News Ticker

Texas shooting puts focus on both sides of extremism

Usama Shami speaks with reporters at the Islamic Community Center of Phoenix (Luqman Patino)

By Luqman Patino –

Police and FBI agents raided the Phoenix apartment shared by the two gunmen who opened fire May 3 in the parking lot of a “Jihad Watch Muhammad Art Exhibit and Cartoon Contest” in Garland, Texas. The award for the contest winner was  $10,000. The event was hosted by the American Freedom Defense Initiative (AFDI). AFDI is led by well-known, and often controversial, activist Pamela Geller. An officer posted at the event was wounded. The officer shot and killed both assailants.

Attention shifted from Texas to Arizona when it was discovered that the assailants were residents of Phoenix. As investigations into the individuals unfold, Phoenix area mosques are receiving attention due to the assailants’ professed association with Islam.

Usama Shami, President of the Islamic Community Center of Phoenix, where both of the shooters, Elton Simpson and Nadir Hamid Soofi, occasionally attended prayer, commented on extreme perspectives on both sides of this event. “I think those two groups feed off of each other, they need each other,” said Shami. “Pamela Geller, she needs this group to show that Islam is a violent religion and these guys who are holding these extreme views, they need someone like Pamela Geller to show that the West are anti-Islam.”

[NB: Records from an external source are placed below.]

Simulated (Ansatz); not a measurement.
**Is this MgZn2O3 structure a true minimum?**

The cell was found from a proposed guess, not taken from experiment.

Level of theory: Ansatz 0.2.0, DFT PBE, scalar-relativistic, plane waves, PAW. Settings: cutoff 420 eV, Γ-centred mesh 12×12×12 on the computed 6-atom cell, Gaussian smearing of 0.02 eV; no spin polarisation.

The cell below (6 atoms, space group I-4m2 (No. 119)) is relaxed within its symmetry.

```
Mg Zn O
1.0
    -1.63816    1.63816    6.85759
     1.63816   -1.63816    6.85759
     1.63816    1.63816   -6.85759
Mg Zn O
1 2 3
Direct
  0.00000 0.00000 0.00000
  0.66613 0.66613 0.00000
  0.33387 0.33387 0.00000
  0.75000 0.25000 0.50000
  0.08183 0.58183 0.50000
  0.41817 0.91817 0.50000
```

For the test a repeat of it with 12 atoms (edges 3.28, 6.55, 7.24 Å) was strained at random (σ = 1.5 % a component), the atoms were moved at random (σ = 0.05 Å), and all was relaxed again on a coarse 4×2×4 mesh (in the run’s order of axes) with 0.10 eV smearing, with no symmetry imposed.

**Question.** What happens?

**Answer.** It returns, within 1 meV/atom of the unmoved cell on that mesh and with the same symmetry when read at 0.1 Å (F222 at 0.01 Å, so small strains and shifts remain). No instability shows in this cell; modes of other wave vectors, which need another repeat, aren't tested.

Usama Shami speaks with reporters at the Islamic Community Center of Phoenix (Luqman Patino)

Usama Shami speaks with reporters at the Islamic Community Center of Phoenix (Luqman Patino)

Geller, the president of AFDI and Stop Islamization of America, has been receiving a lot of press attention after the shooting.

Geller has a long history of anti-Muslim and anti-Islam activity in the United States. Her more publicized demonstrations include her 2010 opposition to the building of a mosque in New York City, claiming that Muslims who pray are “cursing Christians and Jews five times a day,” and her group’s bus ad campaign that included one that read, “Islamic-Jewish hatred: It’s in the Qur’an. Two-thirds of all US aid goes to Islamic countries. Stop racism. End all aid to Islamic countries.” In an April 13 post on, Geller’s blog, she claimed that, “[President Barack] Obama is a third worlder and a coward. He will do nothing but beat up on our friends to appease his Islamic overlords.” The Southern Poverty Law Center includes Geller in the “Extremist Files” describing her as “the anti-Muslim movement’s most visible and flamboyant figurehead.”

She stated on her group’s website that despite the potential risk of violence at the May 3 event in the Dallas area, the event had to be held in support of freedom of speech.

An op-ed written by the editorial board of the New York Times, printed on May 7, positioned the opinion of the board firmly on the side of free speech but not in support of the Dallas-area event. The editorial board wrote in the piece, “There is also no question that however offensive the images, they do not justify murder, and that it is incumbent on leaders of all religious faiths to make this clear to their followers. But it is equally clear that the Muhammad Art Exhibit and Contest in Garland, Tex., was not really about free speech. It was an exercise in bigotry and hatred posing as a blow for freedom.”

The piece ended with the following statement, “Some of those who draw cartoons of the Prophet Muhammad may earnestly believe that they are striking a blow for freedom of expression, though it is hard to see how that goal is advanced by inflicting deliberate anguish on millions of devout Muslims who have nothing to do with terrorism. As for the Garland event, to pretend that it was motivated by anything other than hate is simply hogwash.”

As investigations continue into the motivations and influences of the shooters, a new press narrative seems to be emerging, one that sees signs of extremism on both sides of the barrel.